But the practical experience of working in a modern office can be remarkably frazzled. Instant-communications technology and the natural impatience of co-workers and bosses can create an unholy alliance designed, it seems, to rob the workday of any sustained interval of unbroken attention to a particular task. Social life, allegedly enhanced as networks of acquaintances wire themselves over networks of computer hardware, can be equally jumpy, with constant "friend requests" and "status updates." From email to instant messaging to Twitter - an update service devoted to what-are-you-doing-at-this- moment inanity – the interval between interruptions appears to be approaching zero.
In "Distracted," the free-lance writer Maggie Jackson takes a searching look at this trend, especially the distractions that technology has helped to bring about. The result is a scattershot tour that ranges from anthropology and neuroscience to fast food and the rites of meditating monks. Along the way, Ms. Jackson samples from the thinking of a series of experts – often described as visionaries or mavericks – who study our habits of attentiveness and diversion. The result is more reverie than argument, but "Distracted" does concentrate the mind on a real problem of modern life.
In the workplace, a distracted knowledge worker is a fallow asset. Thus current research into worker habits is especially valuable. In the spirit of Fredrick W. Taylor's scientific management, Ms. Jackson reports, researchers have found that workers "typically change tasks every three minutes" and "take about twenty-five minutes to return to an interrupted task . . . usually plugging into two other work projects in the interim." By one estimate, "interruptions take up to 2.1 hours of an average worker's day and cost the US economy $588 billion a year." Many distractions turn out to be self-initiated: It appears that we just can't wait to read the next email or blog entry or check to see what might be happening in an online discussion.
So what to do? In "Distracted," self-discipline proves the key to the attention puzzle. Martin Seligman and Angela Lee Duckworth, two psychologists at the University of Pennsylvania, recently adapted a famous experiment that tested the willingness of young children to defer gratification: If you put them in a room with some prize – a toy, a marshmallow, an envelope full of money – will they take the prize immediately or hold out for a greater future reward?
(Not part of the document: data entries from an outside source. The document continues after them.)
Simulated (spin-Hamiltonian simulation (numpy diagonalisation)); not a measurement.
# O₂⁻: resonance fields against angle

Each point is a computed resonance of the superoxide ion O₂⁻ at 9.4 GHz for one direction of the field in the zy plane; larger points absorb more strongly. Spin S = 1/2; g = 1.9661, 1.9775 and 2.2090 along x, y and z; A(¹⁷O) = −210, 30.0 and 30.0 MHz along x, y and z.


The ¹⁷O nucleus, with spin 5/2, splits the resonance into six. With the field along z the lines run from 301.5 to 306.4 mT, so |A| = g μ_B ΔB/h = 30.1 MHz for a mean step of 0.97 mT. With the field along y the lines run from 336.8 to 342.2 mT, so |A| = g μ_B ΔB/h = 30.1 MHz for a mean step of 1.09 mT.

In the end, Ms. Jackson makes her way to a Buddhist monastery, where people are learning to practice samatha – that is, to exercise voluntary control over their attention. Mountain retreats may not be for everyone, but the spirit of such an effort makes obvious sense in an era of information glut and tech-driven interruptions. Of course, if samatha – or something like it – turns out to be a good idea, it will be blogged about, praised in group emails, discussed online and debated in instant messages. Work will just have to wait.
But the practical experience of working in a modern office can be remarkably frazzled. Instant-communications technology and the natural impatience of co-workers and bosses can create an unholy alliance designed, it seems, to rob the workday of any sustained interval of unbroken attention to a particular task. Social life, allegedly enhanced as networks of acquaintances wire themselves over networks of computer hardware, can be equally jumpy, with constant "friend requests" and "status updates." From email to instant messaging to Twitter - an update service devoted to what-are-you-doing-at-this- moment inanity – the interval between interruptions appears to be approaching zero.
In "Distracted," the free-lance writer Maggie Jackson takes a searching look at this trend, especially the distractions that technology has helped to bring about. The result is a scattershot tour that ranges from anthropology and neuroscience to fast food and the rites of meditating monks. Along the way, Ms. Jackson samples from the thinking of a series of experts – often described as visionaries or mavericks – who study our habits of attentiveness and diversion. The result is more reverie than argument, but "Distracted" does concentrate the mind on a real problem of modern life.
In the workplace, a distracted knowledge worker is a fallow asset. Thus current research into worker habits is especially valuable. In the spirit of Fredrick W. Taylor's scientific management, Ms. Jackson reports, researchers have found that workers "typically change tasks every three minutes" and "take about twenty-five minutes to return to an interrupted task . . . usually plugging into two other work projects in the interim." By one estimate, "interruptions take up to 2.1 hours of an average worker's day and cost the US economy $588 billion a year." Many distractions turn out to be self-initiated: It appears that we just can't wait to read the next email or blog entry or check to see what might be happening in an online discussion.
So what to do? In "Distracted," self-discipline proves the key to the attention puzzle. Martin Seligman and Angela Lee Duckworth, two psychologists at the University of Pennsylvania, recently adapted a famous experiment that tested the willingness of young children to defer gratification: If you put them in a room with some prize – a toy, a marshmallow, an envelope full of money – will they take the prize immediately or hold out for a greater future reward?
In the end, Ms. Jackson makes her way to a Buddhist monastery, where people are learning to practice samatha – that is, to exercise voluntary control over their attention. Mountain retreats may not be for everyone, but the spirit of such an effort makes obvious sense in an era of information glut and tech-driven interruptions. Of course, if samatha – or something like it – turns out to be a good idea, it will be blogged about, praised in group emails, discussed online and debated in instant messages. Work will just have to wait.